London and St. Thomas mayors are pushing for transit service between the two cities, with thousands of jobs coming to the region and others already here to feed demand.
London and St. Thomas mayors are pushing for transit service between the two cities, with thousands of jobs coming to the region and others already here to feed demand.
Though the need for London-St. Thomas transit has been discussed for years, recent industrial development and the impending arrival of mega-employers including Amazon in Talbotville and Volkswagen are the catalyst to finally make the route a reality, St. Thomas Mayor Joe Preston said Wednesday.
“There’s a true economic reason for it to be there,” he said. “There are six ways from Sunday to get to Toronto, but we can’t get them 15 miles up the highway to London? It doesn’t make sense.”
Officials announced this spring plans to open a multibillion-dollar Volkswagen electric vehicle battery plant in St. Thomas in 2027, expected to attract suppliers to the area as well. The plant alone is expected to employ about 7,000 workers.
Other mega-projects are in the offing, Preston said, including an Amazon distribution center at the former Ford Talbotville site. The operation, with about 1,500, workers, is set to open this year.
In London, Phase 5 of Innovation Park, near Highway 401 and Veterans Memorial Parkway, is set to begin later this year. A London Transit Commission bus route from Argyle Mall to the area launches June 26.
A transit route also could support the Maple Leaf Foods plant on London’s southern edge on Wilton Grove Road that started production last fall, Preston said.
Preston envisions hourly transit service from London to St. Thomas, passing by the Amazon site, or Maple Leaf Foods, or both. The route would use small buses, carrying 15 to 17 passengers, so they could operate at nearly full capacity from the start, he said.
It would be integrated with both St. Thomas’s and London’s transit systems, so riders would not have to pay two fares, he said.
While he believes one-way fares of $5 to $10, or monthly passes, would make the route self-sustaining, neither St. Thomas nor London city hall wants to assume all risk for the project, Preston said.
“We’re asking the province to backstop this. We feel pretty comfortable that it will not be a money-losing venture, that it will pay its own freight,” he said. “But neither of our communities wants to take on that risk or liability without some support from the provincial government.”
The province is being asked for less than $1 million to launch a three-year pilot project, Preston said.

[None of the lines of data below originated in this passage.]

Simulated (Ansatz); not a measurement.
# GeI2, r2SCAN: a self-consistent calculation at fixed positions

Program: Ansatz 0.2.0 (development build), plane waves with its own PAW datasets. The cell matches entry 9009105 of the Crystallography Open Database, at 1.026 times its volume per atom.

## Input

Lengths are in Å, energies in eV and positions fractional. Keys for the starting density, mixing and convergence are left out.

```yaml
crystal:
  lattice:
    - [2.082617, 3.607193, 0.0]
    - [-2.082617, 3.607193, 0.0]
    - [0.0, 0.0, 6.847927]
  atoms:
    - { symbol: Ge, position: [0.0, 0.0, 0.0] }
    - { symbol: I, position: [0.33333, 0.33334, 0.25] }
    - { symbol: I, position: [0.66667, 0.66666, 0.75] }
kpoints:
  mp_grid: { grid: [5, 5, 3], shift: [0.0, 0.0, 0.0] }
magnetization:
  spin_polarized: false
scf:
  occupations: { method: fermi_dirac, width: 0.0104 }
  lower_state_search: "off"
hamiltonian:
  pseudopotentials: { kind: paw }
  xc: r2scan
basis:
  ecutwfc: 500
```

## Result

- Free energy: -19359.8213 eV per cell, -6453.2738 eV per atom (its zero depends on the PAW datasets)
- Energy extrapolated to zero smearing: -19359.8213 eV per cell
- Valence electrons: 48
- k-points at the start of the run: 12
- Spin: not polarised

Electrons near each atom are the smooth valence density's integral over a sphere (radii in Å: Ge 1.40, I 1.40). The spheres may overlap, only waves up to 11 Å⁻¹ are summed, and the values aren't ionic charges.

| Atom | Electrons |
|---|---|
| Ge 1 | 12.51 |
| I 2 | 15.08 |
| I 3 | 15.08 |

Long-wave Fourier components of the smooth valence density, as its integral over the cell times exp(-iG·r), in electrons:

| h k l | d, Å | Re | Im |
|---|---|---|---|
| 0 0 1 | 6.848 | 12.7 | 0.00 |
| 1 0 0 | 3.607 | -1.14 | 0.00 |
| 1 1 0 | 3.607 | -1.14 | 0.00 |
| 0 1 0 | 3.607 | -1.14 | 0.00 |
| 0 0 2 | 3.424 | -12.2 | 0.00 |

He and London Mayor Josh Morgan hope to speak with Transport Minister Caroline Mulroney at the Association of Municipalities of Ontario annual conference in London in August.
“We’re actively engaging with the province about transit between our communities,” Morgan said. “When you think about how many people go between London and St. Thomas on a daily basis, how many jobs each of us has in our industrial areas, it only makes sense to investigate how we can flow people more efficiently between those areas.”
In London-St. Thomas route makes particular sense with some of the transit pieces in the city’s south end, including the southern terminus of London’s bus rapid transit at White Oaks Mall and the new route through Innovation Park, Morgan said.
“There’s a movement of people that has to happen in this area that, through collaboration with Mayor Preston and the province, maybe we can find solutions to,” he said.
In London-St. Thomas bus link would add to intercommunity routes between London’s Argyle Mall transit hub and Dorchester, London and Grand Bend, and Strathroy and Grand Bend, Morgan said.
“This could be a very popular piece,” Preston said. “Right now, the only way to get between London and St. Thomas if you don’t have a car is to take a cab, and that’s about $40.
“We’re quite anxious to move this forward.”